Count urges maintenance of super's sole purpose

trustee cooper review government super funds

23 October 2009
| By Mike Taylor |

Accountancy-based dealer group Count Financial has used its submission to the Cooper Review to warn the Government against using superannuation to advance policy objectives beyond promoting retirement incomes adequacy in Australia.

The Count submission, lodged with the Cooper Review this week, says that the success of the Australian superannuation system is owed to the sole-purpose test, which allows super funds to be run solely for a very select number of reasons, commonly the provision of retirement benefits.

“To use the system to advance other policy objectives would in a way dilute this critical test, so a superannuation fund trustee may no longer be solely focused on the provision of retirement benefits to a particular member, but potentially the provision of these benefits, subject to a range of other policy requirements,” it said.
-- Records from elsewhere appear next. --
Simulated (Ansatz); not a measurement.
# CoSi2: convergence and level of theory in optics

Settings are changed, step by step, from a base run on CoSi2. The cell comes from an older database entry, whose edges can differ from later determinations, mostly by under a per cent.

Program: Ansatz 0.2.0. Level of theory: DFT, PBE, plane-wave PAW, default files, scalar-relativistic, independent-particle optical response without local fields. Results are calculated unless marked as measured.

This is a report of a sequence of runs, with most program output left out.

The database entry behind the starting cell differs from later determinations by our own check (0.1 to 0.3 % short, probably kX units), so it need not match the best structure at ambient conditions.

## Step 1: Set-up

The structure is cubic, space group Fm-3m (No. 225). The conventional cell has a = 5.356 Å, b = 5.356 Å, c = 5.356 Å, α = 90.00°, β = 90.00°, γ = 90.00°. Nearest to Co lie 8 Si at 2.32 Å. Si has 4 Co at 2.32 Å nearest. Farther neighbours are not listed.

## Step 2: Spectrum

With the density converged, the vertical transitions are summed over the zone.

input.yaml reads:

The Count document said that such a move would risk disengaging some individuals from the superannuation system, given the potential uncertainty about what would be driving trustee decisions, and also the uncertainty surrounding whether other government policy objectives would change over time.

The Count submission also strongly opposes government-mandated investment, arguing that governments should not have influence over a particular investment or asset class, including infrastructure.

“Trustees should continue to be able to choose investments from their fund purely on the basis of the needs of their membership, and the provision of retirement benefits to those members in the most appropriate way,” it said.